Publish/Retrieve Encoding Behavior
This section covers the following topics:
Default Publish/Retrieve Behavior
All HTML files are published with a file encoding that indicates the
character set of the HTML file. This encoding is either automatically
generated or user-specified. All published files are read as binary data.
When retrieved, all HTML files are written as binary data.
By default, no translation occurs. However, translation does occur when a
file encoding is specified in the retrieve CALL routine (such as
RETRIEVE_PACKAGE, for example).
User-Specified Encoding in PACKAGE_PUBLISH
You may specify an encoding on the PACKAGE_PUBLISH CALL
routine to indicate the file's character set. The encoding
values of ASCII, EBCDIC_R15 and EBCDIC_R25 are treated
as special cases in the encoding rules below.
Rules for Determining File Encoding
The file encoding that is published with each HTML file is
determined by the following rules.
-
The HTML file is searched for
charset=
within
the META tags. The following rules govern the search:
- The search covers only the META tags found within the HEAD
portion of the document.
- META tags within comments are ignored.
- By default, the search uses the encoding of the native session. If a
special encoding is specified (ASCII, EBCDIC_RS25 or EBCDIC_RS15), the
search uses that encoding rather than the native session encoding.
- The encoding specified within the META tag always takes
precedence over user-specified encodings on the INSERT_HTML CALL routine.
-
If the encoding value is found within the HTML file, that value is
published as the encoding value.
-
If the encoding value is not found within the HTML, and if a user-specified
encoding value was not provided on the INSERT_HTML CALL routine, the native
session encoding is published as the encoding value.
-
If the encoding value is not found within the HTML, and if the user-specified
encoding is not a special case (not ASCII, EBCDIC_RS25, or EBCDIC_RS15),
then the user-specified encoding value is published as the encoding value.
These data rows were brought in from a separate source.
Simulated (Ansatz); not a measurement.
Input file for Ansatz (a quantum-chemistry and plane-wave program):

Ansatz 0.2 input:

- If the encoding value is not found within the HTML file, and if a special
encoding value of ASCII was specified, the following rules apply:
- If running on an ASCII host at publish time, an attempt is made to use
the current locale information to determine the flavor of ASCII encoding. If
the locale information is unavailable, the native session encoding is used.
- If running on an EBCDIC host at publish time, an attempt will be made to use
the current locale information to determine the transport format. If set, the
transport format is the encoding that is used. If not set, the default
becomes ISO-8859-1.
- If the encoding value is not found within the HTML file, and if a special
encoding value of EBCDIC_RS15 is specified, an encoding value of OPEN_ED-1047
is used, regardless of the host operating environment.
- If the encoding value is not found within the HTML file, and if a special
encoding value of EBCDIC_RS25 is specified, an encoding value of EBCDIC1047
is used, regardless of the host operating environment.
Specifying an Encoding on the Retrieve
By default, no translation occurs when HTML files are retrieved; the files
are written as binary data. To override the default at retrieve time, supply an
encoding property. This property indicates that the HTML files should
be translated into the specified character set encoding. The encoding that is
published with the file is used as the source encoding, and the user-specified
encoding is used as the destination encoding.